WAEC to install metal detectors to check exams malpractices during WASSCE
The West African Examination Council (WAEC) and Ghana Education Service (GES) have decided to install metal detectors at all examination centres during the upcoming West Africa Senior School Certificate Examination WASSCE to check fraud and cheating.
Reverend Simon A. Asige, Director for Secondary Schools of the Ghana Education Service, made this known when he addressed the Fifth Speech and Prize Giving-Day and 22nd Anniversary Celebration of Agona Kwanyako Senior High and Technical School on Saturday.
The celebration was under the theme: “Discipline, an Effective Tool to Achieve Academic Excellence”.
According to him this would help reduce rampant examination malpractices including students concealing mobile phones and other foreign materials into examination halls that resulted in the cancellation of some examination papers.
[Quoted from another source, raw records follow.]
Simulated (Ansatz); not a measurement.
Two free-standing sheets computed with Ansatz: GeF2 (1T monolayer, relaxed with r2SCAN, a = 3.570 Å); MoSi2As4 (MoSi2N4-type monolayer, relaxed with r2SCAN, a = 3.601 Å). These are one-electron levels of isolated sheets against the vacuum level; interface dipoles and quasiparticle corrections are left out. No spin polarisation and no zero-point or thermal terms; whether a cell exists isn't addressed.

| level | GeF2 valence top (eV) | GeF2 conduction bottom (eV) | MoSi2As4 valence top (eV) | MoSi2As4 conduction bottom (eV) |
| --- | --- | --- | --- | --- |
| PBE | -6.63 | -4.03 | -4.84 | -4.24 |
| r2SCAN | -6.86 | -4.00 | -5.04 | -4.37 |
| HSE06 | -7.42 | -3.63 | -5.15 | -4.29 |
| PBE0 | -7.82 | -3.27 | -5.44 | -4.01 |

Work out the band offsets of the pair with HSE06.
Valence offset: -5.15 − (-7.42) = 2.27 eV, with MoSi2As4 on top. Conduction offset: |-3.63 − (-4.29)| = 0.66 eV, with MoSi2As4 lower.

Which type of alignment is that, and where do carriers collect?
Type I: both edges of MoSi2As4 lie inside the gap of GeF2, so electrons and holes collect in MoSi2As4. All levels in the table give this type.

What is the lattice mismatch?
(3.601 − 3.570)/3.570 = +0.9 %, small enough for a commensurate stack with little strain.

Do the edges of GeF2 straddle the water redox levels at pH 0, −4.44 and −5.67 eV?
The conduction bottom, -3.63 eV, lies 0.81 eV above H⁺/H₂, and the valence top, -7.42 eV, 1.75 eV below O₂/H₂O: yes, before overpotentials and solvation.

Rev. Asige said the GES would ensure that 2013 WASSCE was conducted devoid of cheating and other related issues that could undermine the credibility of the examinations.
“This 2013 WASSCE is historic because this is the first time GES is organizing examinations in the same year for both forms three and four students,” he said.
Rev. Asige said the measure would also be applied in the November/December Private Examinations and cautioned students to desist from examination malpractices.
He, therefore, advised parents and guardians to encourage their wards and children to study hard to enable them to achieve better results.
On the strike action, Rev Asige said everything possible was being done by GES and Government to resolve the impasse between members of Ghana National Association of Teachers (GNAT) and National Association of Graduate Teachers (NAGRAT).
Mrs Mary Asare Addo, Agona East Director of Education and Acting Headmistress of the school, appealed to the government and other non-governmental organizations to come to the aid of the school.
She said the school could boast of one single bungalow for the teachers adding that majority of them commute from Agona Swedru and other near-by towns, a situation that affected teaching and learning .
She expressed regret that the school with a population of 1,377 is using a 20-seater library capacity with no assembly hall, modern kitchen and others.
Dr Gordon Senanu, Acting Director of the Language Center, University of Ghana, Legon, appealed to students to uphold discipline which was the only way to achieve academic excellence.
He called on them to desist from demonstrations and other related issues that could retard their progress in future.